Ofelia Garcia Hunter, The Premont Journal

Correctional officers at the Jim Wells County jail are the first in the Coastal Bend to utilize a tool to keep track of inmates' routine that would eventually eliminate paperwork, county officials said.

"We used commissary's money to buy this for the protection of the inmates, correctional officers and everybody that's involved with the inmates," Jim Wells County Sheriff Oscar Lopez said.

The six-inch baton-like instrument called "the pipe" stores data as jail officials make their rounds during security checks and other day-to-day routine procedures. The officer waves it in front of a chip that is installed in every inmate's cell and the pipe loads the exact time and place to keep track of each inmate. The date is downloaded to a computer that registers every move of each inmate from recreation time to when they received their meals.

The department purchased two pipes, the computer system—Guard 1Plus and 18 chips for each officer who works with inmates for $7,000. The jail started using the system on Dec. 13.

"You can use it to magistrate, making security checks, visitations and all that gets downloaded into the computer," said jail administrator Sgt. Sandra Salas.

Capt. Rene Gonzalez with the jail division said logging in the information manually could be a thing of the past because the system will have all the details of each inmate on computer that can be printed out.

"We are going from paper logs to computerized data," he said. "Everything is stored in the computer."
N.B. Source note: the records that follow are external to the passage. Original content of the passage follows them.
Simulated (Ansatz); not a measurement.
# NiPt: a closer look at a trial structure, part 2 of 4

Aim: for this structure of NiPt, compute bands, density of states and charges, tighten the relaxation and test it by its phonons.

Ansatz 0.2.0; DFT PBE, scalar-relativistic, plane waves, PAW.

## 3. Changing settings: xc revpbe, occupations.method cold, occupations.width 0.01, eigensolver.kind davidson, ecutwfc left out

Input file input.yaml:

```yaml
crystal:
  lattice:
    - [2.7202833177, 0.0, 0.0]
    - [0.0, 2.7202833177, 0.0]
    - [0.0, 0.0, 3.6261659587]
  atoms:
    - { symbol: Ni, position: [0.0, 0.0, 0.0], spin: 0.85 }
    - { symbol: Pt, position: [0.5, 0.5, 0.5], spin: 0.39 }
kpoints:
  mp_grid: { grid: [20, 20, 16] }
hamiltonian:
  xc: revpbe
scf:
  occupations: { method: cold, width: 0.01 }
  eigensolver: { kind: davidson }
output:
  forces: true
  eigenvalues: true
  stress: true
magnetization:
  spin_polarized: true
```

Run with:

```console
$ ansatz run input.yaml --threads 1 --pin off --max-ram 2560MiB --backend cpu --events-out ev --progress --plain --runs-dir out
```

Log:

With a click of a mouse, Gonzalez and other jail officials can have any of the 62 inmates' information currently in jail at their fingertips and their whereabouts at any time. Gonzalez said the chips would have to be replaced with normal wear, but the pipe has a lifetime warranty. He said that a facility in Jourdanton has used the same tool with success.

"This is very reliable and other facilities have used it," Gonzalez said.